‘The IPO market is cooling off and getting a reality check.’

Both the primary and secondary markets may be in for correction in the coming weeks, Raamdeo Agrawal, chairman, Motilal Oswal Financial Services, tells Ashley Coutinho/Business Standard.

What is your outlook for Indian equities?

We have had a wonderful last one year from Diwali to Diwali and there might be some consolidation from here on.

Foreign portfolio investors have stepped up their selling as they consider India to be among the most expensive markets in the world right now.

But somewhere down the line after 10-15 per cent correction they will also turn around and become buyers.

Structurally, retail investors are participating big time in India.

So whenever the FPI mood changes we will have a situation where both retail and institutional investors will be buyers.

What are the global cues to watch out for?

In the last two years the world has got used to an extremely accommodative Fed in terms of liquidity as well as cost.

Both these scenarios could change in the next 12 months and the scale of change could be very large.

There could be a significant cut in liquidity and the interest rate cycle could also move up.

This is the first time in history that the world is trading at negative rates of 5-6 per cent.

Next year may be the year of consolidation for the markets and one needs to tread carefully.

Analysts seem optimistic about corporate earnings growth. What is your take on it?

This is the first time in many years that analysts have not cut back their estimates on corporate earnings growth for Nifty 50 companies.

We have seen analysts starting the year at Rs 700 and then going back to Rs 600 or Rs 650.

This year they are holding on to Rs 730 and next year they may raise it to Rs 830 or Rs 850.

What about the economy?

There is a lot of momentum building up in the economy.

There is a view that we may be seriously at the cusp of a private capex cycle and that the China plus one manufacturing strategy for companies will kick off in earnest next year.

The credit offtake in the economy will pick up pace once the country opens up and consumers and corporates get their confidence back.

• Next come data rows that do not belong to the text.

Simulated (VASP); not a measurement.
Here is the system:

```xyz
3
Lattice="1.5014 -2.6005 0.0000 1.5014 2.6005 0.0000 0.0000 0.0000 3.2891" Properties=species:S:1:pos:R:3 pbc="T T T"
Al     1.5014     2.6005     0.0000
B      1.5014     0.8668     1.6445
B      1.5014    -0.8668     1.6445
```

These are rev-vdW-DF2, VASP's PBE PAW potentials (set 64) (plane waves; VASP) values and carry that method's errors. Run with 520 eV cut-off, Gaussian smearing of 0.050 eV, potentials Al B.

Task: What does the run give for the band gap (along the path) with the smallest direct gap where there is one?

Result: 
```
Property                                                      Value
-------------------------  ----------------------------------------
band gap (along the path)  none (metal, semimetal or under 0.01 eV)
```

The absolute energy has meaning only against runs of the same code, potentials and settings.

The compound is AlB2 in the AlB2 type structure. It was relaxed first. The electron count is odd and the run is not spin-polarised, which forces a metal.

Right now, the corporates are still deleveraging and at some point this will change and companies will start spending on capex.

If the country were to grow at 8 per cent next year, which is a high probability, the markets will start to look reasonably priced as well.

We have seen record IPO issuances this year. Will the momentum continue?

The IPO market is cooling off and getting a reality check.

The valuations are getting cut by 30 to 40 per cent and I’m quite sure some of the issues are getting shelved.

It’s a process. We saw a flurry of issuances this year and now we may be gearing up for some correction.

Both the primary and secondary markets may be in for some correction going forward.

Which are the sectors that you find attractive?

We are bullish on financials, insurance and digital companies as well as some select consumer names.

We are still hopeful that automotives will turn around and deliver.

Most of the companies in our portfolio are legacy companies.

We are allocating small portions in digital companies in our portfolio to ensure that we do not miss out on the stellar growth that some of these companies may witness over the next 10-15 years.

We need to look at the digital space positively; may be some of the companies are overhyped right now but there is value to be found in this space.

The key aspect to look at while assessing digital companies is if they will survive in the next 5, 10 or 15 years.

If they do, the potential for growth could be significant.